Today is September 1, 2013.
The 20th of this month will mark 2 years since my Rob
died. My children have lived fatherless
and I have been widowed for 712 days now.
The memories of and from my marriage to my Rob will never go
away.
They are as much a part of me as is my breathing.
But more than not now, they make me smile and sometimes make
me even break out into a full blown laugh as I remember.
On some days, the memories pound on the walls of my
world.
On some days, the memories weave in and out of my life
seamlessly as the day goes on.
On some
days, the memories present themselves in a more subtle fashion.
But they’re always there – whether it’s in the way one of my
children smiles at me or whether it’s coming across a note he wrote me as I’m
continuing the process of going through everything.
The difference, though, that I’ve noticed in the last little
while is that now as the memories make their way into my day, thoughts of
gratitude for the moments I have lived with my Rob and the family we had are
what comes to mind most.
This morning in church, we sang this song.
“Here I Am, Lord.” A song
that Rob and I basically adopted as one of the “theme songs” for our upcoming life
of ministry. It was sung at the first
Annual Conference I attended with my Rob when he received his “License To
Preach.” Rob was “on loan” to the
Western NC Conference while he was a student at Duke
Divinity School
so this Annual Conference was held at Lake Junaluska . It was such a fun week for us. I was finished teaching for the year. We would be moving into the parsonage of
Rob’s first church appointment soon after this conference. Our dreams were being realized. He was so happy. And it was wonderful. One of the lines in this song – “I will go,
Lord, if You lead me. I will hold Your
people in my heart” was especially meaningful to us as we started our journey
of ministry and all of the moves we knew it would involve. Rob used this song often in his ministry and
until the nodules on my vocal chords silenced my singing voice, we sang this
song as a duet often with Rob playing his guitar for us.
I’ve heard this song many times over the years in many
settings. And since Rob died, the tears
have flowed freely and often as I’ve heard it.
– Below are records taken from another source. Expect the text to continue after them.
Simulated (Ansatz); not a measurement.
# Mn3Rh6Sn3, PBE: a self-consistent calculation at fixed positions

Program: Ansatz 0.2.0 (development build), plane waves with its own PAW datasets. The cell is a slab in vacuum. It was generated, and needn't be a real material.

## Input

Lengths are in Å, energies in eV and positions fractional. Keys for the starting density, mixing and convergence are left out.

But today, as I sang the words as well as I could and listening to the
words when I could not get my singing voice to work, it was as if God was
smiling with me as I remembered watching my Rob cross the stage to receive his
“license to preach.” And I didn’t
cry. I just smiled. And I was grateful that we had what we
had. I am grateful that Rob and I “went
where God led” and that we “held His people (at every appointment) in our
hearts.” And I am grateful that since
Rob died, I have continued to “go where He has led me.” And I still “hold all of His people in my
heart.”
Tonight, as I was trying to find something on television to
play in the background as I worked on bills (fun
night, huh?), I came across the movie; “We Are Marshall .”
And again, I just smiled.
Rob and
I started taking our kids to a place at the beach during the winter months. It has an indoor water park and we couldn’t
afford it in the summer so it became a winter tradition that I have continued
to maintain. We could only afford a
couple of nights so we always tried to make the most of every minute the water
parks were open. As soon as we would
arrive and get the luggage to the room, Rob would take all of the kids down to
swim and I would always stay in the room and unpack. And because I love having it in the
background, I always turned on the television as I unpacked. One year, a movie caught my attention because
of the East Carolina connection and I watched
it. It was “We Are Marshall.” Marshall ’s
football team died in a plane crash on their way home from playing ECU and the
movie chronicles how the college dealt with the grief and rebuilt the football
program.
It was a great movie. I watched it again tonight (still haven’t finished the bills) and
just like this morning, I didn’t cry. I
just smiled at the memories it brought back of our winter get-aways and all of
the fun we would have on those trips.
And I was and am grateful we had those moments as a family.
My children and I have made many new memories since Rob died. And even though they miss him still, they are
doing well. Nothing can ever replace
what we have all lost but I am grateful to God that happiness has found its way
back into the lives of my babies. And,
even though I certainly still have my bad days, I am grateful I am not stuck in
the quagmire of grief that overcomes so many.
I have been very intentional in my (and
our) grief process to not let this happen.
I will forever feel blessed that I married my Rob and made a
family with him. I will smile when I
hear “Here I Am” and I will smile when I happen across a movie that reminds me
of him. But, as I enter into this month
– the month that will mark 2 years - I am ready to make and add more new
memories to the ones already cataloged in my mind. And I look forward to having many more
moments - old and new - that will make me smile.